The Chapel of the Franks and the memory of Our Lady of Sorrows

The access to the Chapel of the Franks, also called the Chapel of the Torment, Chapel of the Seven Sorrows of the Blessed Virgin Mary or Our Lady Sorrows
The access to the Chapel of the Franks, also called the Chapel of the Torment, Chapel of the Seven Sorrows of the Blessed Virgin Mary or Our Lady Sorrows

 

Fr. Virgilio Corbo, one of the most important archaeologists in the Holy Land, wrote that “the splendid façade of the Holy Sepulchre is one of the finest works of Crusader architecture that has been preserved in the Holy Land.” Making the entrance to the Basilica of the Holy Sepulchre in Jerusalem more peculiar is certainly the presence of the Chapel of the Franks, a gem set just behind Calvary, to which it is inseparably linked.

Overlooked by visitors to the Basilica, the history of this small space, raised above the level of the esplanade, tells the story of the events of the Basilica over the centuries.

Its building dates back to the 11th century, when the Crusaders decided to introduce a new entrance to Calvary to reduce the flow of pilgrims on the mount of the crucifixion. The fourteen steps on the side of the portal ended in an open loggia, the position of the guards who directed the entrances of the visitors to Calvary, reached through a small door decorated with columns, finely sculpted and wrought capitals and a rich decoration on the architrave and on the lunette window above.

“When Jerusalem was taken by Saladin in 1187, eleven of the twelve doors of the Basilica were walled up,”  explains fr. Stéphane Milovitch, current President of the Holy Sepulchre, “and this Crusader vestibule was also closed on three sides. It was clear that the  sultan wanted to control and manage access to the Sepulchre through the only door left open on the esplanade, the keys of which are today still in the hands of a Muslim family who inherits the prerogative.

The small loggia, having lost its original function as a passage, ended up by acquiring a new purpose and, in the attempt to assign the evangelical facts of the Passion of Christ to precise places, gradually the present-day attribution of the chapel to the Mater Dolora was reached, in memory of the immense grief of Mary at the foot of the cross. This is why the chapel was called the “Chapel of the Spasm” or of “Our Lady of Sorrows” or “of the Seven Sorrows of the Blessed Virgin Mary” (the name of “Chapel of the Franks” is more recent and comes from the habit of the other communities resident in the Sepulchre to call the Franciscans by the name of “Frank religious).

In 1635, the Custody of the Holy Land obtained the “redemption” of the Chapel and the  site, which remained physically outside the basilica, was entrusted to the friars of St Saviour’s convent. The new rights acquired are described with great precision by  Bernardino Surio, president of the Holy Sepulchre who recalled in 1666: “Our religious of St Saviour’s Convent come every day to celebrate Holy Mass. Only they have the key and keep a light lit in there.” Over the years, it was considered a privileged place for the pilgrims because through the window they could see the place of the crucifixion and obtain the benefits granted by the indulgence, by saving the tax that the porters then demanded for opening the door of the basilica.

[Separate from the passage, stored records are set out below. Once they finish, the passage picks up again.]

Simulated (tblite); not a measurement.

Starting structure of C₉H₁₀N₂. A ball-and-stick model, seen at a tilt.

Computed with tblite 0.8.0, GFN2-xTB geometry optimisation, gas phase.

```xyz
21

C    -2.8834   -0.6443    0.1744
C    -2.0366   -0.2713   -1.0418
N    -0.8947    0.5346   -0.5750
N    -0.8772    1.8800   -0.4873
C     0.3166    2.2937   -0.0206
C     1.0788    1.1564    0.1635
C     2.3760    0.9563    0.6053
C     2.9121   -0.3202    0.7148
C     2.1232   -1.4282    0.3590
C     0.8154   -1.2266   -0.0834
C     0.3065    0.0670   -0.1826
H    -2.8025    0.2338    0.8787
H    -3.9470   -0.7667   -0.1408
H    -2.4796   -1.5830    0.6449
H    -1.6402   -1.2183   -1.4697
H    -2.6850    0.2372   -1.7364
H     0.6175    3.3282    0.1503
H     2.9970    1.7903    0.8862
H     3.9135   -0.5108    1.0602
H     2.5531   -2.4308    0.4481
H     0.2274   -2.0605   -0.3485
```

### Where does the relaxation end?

To date the Chapel is still officiated by the friars of St Saviour and it is the habit that the keys are entrusted specifically to the secretary of the Custody of the Holy Land. “It is truly a great grace to celebrate Mass in this small Chapel, which is a place of prayer where it is possible to find a more intimate concentration, just a few metres from the rock of Calvary, especially in periods when there are more pilgrims in the Basilica,” admits fr. Alberto Joan Pari, the current secretary of the Custody of the Holy Land. The restoration work in 2014  restored splendour to the works of art that are there, such as the Crusader capitals, masterpieces of sculpture, the polychromatic marble floor in Comatesque style and the original mosaic decoration  which covers the arch of access to Calvary.”

The 18th century gilded wooden altar by fr. Giuseppe da S. Francisco, a Portuguese sculptor, is dominated by two winged cherubs bearing the scroll QUAE HIC STABAT DOLOROSA, ECCE MATER TUA AMOROSA. The words refer to the theme of Stabat Mater and the iconography of the sorrow of the Virgin Mary on the death of Christ is also shown on the 19th century altarpiece, where Mary, John and Mary Magdalen look at the place of the crucifixion. 

At present the daily procession – which the friars of the Custody have been doing uninterruptedly since the 14th century in the Basilica – stops to remember Our Lady of the Sorrows next to the altar of the Latins, where there is the wooden statue of the Blessed Virgin Mary, donated in 1778 by Maria the Pious, Queen of Portugal. However, the Chapel of the Franks is still a special and unique place today, as centuries-old testimony of the great devotion for the place of the death of Jesus and the grief of Mary at the foot of the cross.